In the Potts Cup, Queens seen off Stranraer 3-0 before a 2-1 replay victory in the final against Nithsdale Wanderers (the initial game was 2-2).
After the Charity Cup final Nithsdale Wanderers must by now have been sick of the sight of the Queens side. A 3-1 Doonhamers victory brought the season to an end.
In a veritable vortex of transfer activity Ian Dickson was transferred from Queens in January 1921 to Aston Villa. All three of Jimmy McKinnell from Dalbeattie, Willie McCall and Tom Wylie were sold to Blackburn Rovers around the same time. This combined with Dickson’s move to Villa helped fund Queens’ purchase of Palmerston Park in 1921 for £1,500.
The departure of a player of Ian Dickson’s undoubted calibre from such a fledgling outfit could be looked back upon as a player who would take a lot of replacing. However Dickson’s name on the Queens team sheet was replaced by that of a certain Hughie Gallacher
. These two and Halliday
were the three strikers to play in Queens very first two seasons before moving on to successful careers in England’s top division.

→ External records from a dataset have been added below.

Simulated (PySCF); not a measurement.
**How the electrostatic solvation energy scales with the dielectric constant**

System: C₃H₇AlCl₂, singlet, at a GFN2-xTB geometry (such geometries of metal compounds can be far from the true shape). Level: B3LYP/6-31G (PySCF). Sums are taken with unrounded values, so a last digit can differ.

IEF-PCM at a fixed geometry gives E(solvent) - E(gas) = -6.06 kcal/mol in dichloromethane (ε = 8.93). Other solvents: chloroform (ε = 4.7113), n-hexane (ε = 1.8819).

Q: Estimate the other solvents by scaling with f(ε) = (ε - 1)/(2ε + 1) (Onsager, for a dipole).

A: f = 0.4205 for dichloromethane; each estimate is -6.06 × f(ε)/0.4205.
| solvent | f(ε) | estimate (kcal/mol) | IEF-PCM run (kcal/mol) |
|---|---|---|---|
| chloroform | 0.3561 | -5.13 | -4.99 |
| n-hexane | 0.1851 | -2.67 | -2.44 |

For this article Aston Villa’s club historian John Lerwill (the Ian Black of Villa) provided the following with regard to Ian Dickson: “A robust centre-forward who used his weight to good effect. Ian was marvellously adept at stealing in unnoticed behind a defence. He did score a few.”
Indeed he did.
In that first season at Aston Villa, Dickson scored 2 goals from his 8 appearances. It was however the 1921/22 season that Villa Park seen the best of Ian Dickson - he hit 28 goals from his 42 appearances. This made Dickson Villa’s top scorer that season. The Birmingham side finished 5th in England’s top division. In the FA Cup they knocked out Derby (6-1), Luton (1-0) and Stoke (4-0 in a replay after 0-0 in the first game). Then after drawing 2-2 away to Notts County in the fourth round Villa lost the replay 4-3.
(Notts County 4, Villa 3, 8th March 1922. Villa’s goals were an Ian Dickson double and one by Billy Walker)
Ian Dickson’s 31 goals from 76 league games and 8 goals from 7 cup matches give him a total return of 83 Aston Villa games scoring 39 goals. Dickson played alongside Billy Walker (Villa’s all time record scorer) and Len Capewell (Capewell scored 100 goals for Villa).
Ian Dickson left Aston Villa for Middlesbrough in December 1923 for a fee of £3000. In season 1924/25 Dickson finished as joint top scorer at ’Boro along with Owen Williams.
Ian Dickson died in 1976.
The Ian Dickson of today
Since the above article was first published we have identified that Ian Dickson’s grandson, also called Ian Dickson, is today massively successful in the entertainment industry. The following is extracted from an article that was first published on a previous version of qosfc.com in 2008.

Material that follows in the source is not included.